Re: disfavoring unparameterized nested loops - Mailing list pgsql-hackers

On Mon, Jun 21, 2021 at 11:55 AM Tom Lane <tgl@sss.pgh.pa.us> wrote:
> There are certainly cases where the optimizer can prove (in principle;
> it doesn't do so today) that a plan node will produce at most one row.
> They're hardly uncommon either: an equality comparison on a unique
> key, or a subquery with a simple aggregate function, come to mind.

Hmm, maybe I need to see an example of the sort of plan shape that you
have in mind. To me it feels like a comparison on a unique key ought
to use a *parameterized* nested loop. And it's also not clear to me
why a nested loop is actually better in a case like this. If the
nested loop iterates more than once because there are more rows on the
outer side, then you don't want to have something on the inner side
that might be expensive, and either an aggregate or an unparameterized
search for a unique value are potentially quite expensive. Now if you
put a materialize node on top of the inner side, then you don't have
to worry about that problem, but how much are you saving at that point
vs. just doing a hash join?

> I'd be a lot happier if this proposal were couched around some sort
> of estimate of the risk of the outer side producing more than the
> expected number of rows.  The arguments so far seem like fairly lame
> rationalizations for not putting forth the effort to do that.

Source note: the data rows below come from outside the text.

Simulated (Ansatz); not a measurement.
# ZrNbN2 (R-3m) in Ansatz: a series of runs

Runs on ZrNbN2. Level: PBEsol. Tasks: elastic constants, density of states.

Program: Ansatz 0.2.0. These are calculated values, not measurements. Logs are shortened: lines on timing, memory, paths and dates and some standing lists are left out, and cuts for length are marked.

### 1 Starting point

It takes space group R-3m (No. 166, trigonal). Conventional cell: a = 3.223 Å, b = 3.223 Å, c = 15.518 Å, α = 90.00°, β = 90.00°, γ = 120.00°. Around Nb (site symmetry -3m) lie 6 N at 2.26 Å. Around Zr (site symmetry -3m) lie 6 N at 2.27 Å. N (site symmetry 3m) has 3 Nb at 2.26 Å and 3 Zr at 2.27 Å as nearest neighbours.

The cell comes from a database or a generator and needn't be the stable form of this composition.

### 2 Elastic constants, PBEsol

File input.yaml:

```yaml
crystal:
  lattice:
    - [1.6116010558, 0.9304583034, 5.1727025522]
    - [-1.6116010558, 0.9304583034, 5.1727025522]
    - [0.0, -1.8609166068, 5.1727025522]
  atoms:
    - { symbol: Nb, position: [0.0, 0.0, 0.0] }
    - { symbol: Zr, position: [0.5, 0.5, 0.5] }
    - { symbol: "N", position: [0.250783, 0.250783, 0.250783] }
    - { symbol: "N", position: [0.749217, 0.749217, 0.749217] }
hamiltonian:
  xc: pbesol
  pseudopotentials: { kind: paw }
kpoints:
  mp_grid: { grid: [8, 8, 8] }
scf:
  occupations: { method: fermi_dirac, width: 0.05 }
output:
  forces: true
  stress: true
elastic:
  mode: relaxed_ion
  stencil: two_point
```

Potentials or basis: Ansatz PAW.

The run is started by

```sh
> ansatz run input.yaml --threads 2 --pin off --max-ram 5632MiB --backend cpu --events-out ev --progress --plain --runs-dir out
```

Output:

I don't understand how to generate a risk assessment or what we ought
to do with it if we had one. I don't even understand what units we
would use. We measure costs using abstract cost units, but those
abstract cost units are intended to be a proxy for runtime. If it's
not the case that a plan that runs for longer has a higher cost, then
something's wrong with the costing model or the settings. In the case
of risk, the whole thing seems totally subjective. We're talking about
the risk that our estimate is bogus, but how do we estimate the risk
that we don't know how to estimate? Given quals (x + 0) = x, x = some
MCV, and x = some non-MCV, we can say that we're most likely to be
wrong about the first one and least likely to be wrong about the
second one, but how much more likely? I don't know how you can decide
that, even in principle. We can also say that an unparameterized
nested loop is more risky than some other plan because it could turn
out to be crazy expensive, but is that more or less risky than
scanning the index on b as a way to implement SELECT * FROM foo WHERE
a = 1 ORDER BY b LIMIT 1? How much more risky, and why?

And then, even supposing we had a risk metric for every path, what
exactly would we do with it? Suppose path A is cheaper than path B,
but also more risky. Which should we keep? We could keep both, but
that seems to be just kicking the can down the road. If plan B is
likely to blow up in our face, we should probably just get rid of it,
or not even generate it in the first place. Even if we do keep both,
at some point we're going to have to make a cost-vs-risk tradeoff, and
I don't see how to do that intelligently, because the point is
precisely that if the risk is high, the cost number might be totally
wrong. If we know that plan A is cheaper than plan B, we should choose
plan A. But if all we know is that plan A would be cheaper than plan B
if our estimate of the cost were correct, but also that it probably
isn't, then what we actually know is nothing. We have no principled
basis for deciding anything based on cost unless we're reasonably
confident that the cost estimate is pretty good. So AFAICT the only
principled strategy here is to throw away high risk paths as early as
we possibly can. What am I missing?

The other thing is - the risk of a particular path doesn't matter in
an absolute sense, only a relative one. In the particular case I'm on
about here, we *know* there's a less-risky alternative. We don't need
to quantify the risk to know which of the two options has more. In
many other cases, the risk is irreducible e.g. a default estimate
could be totally bogus, but switching paths is of no help in getting
rid of it.

-- 
Robert Haas
EDB: http://www.enterprisedb.com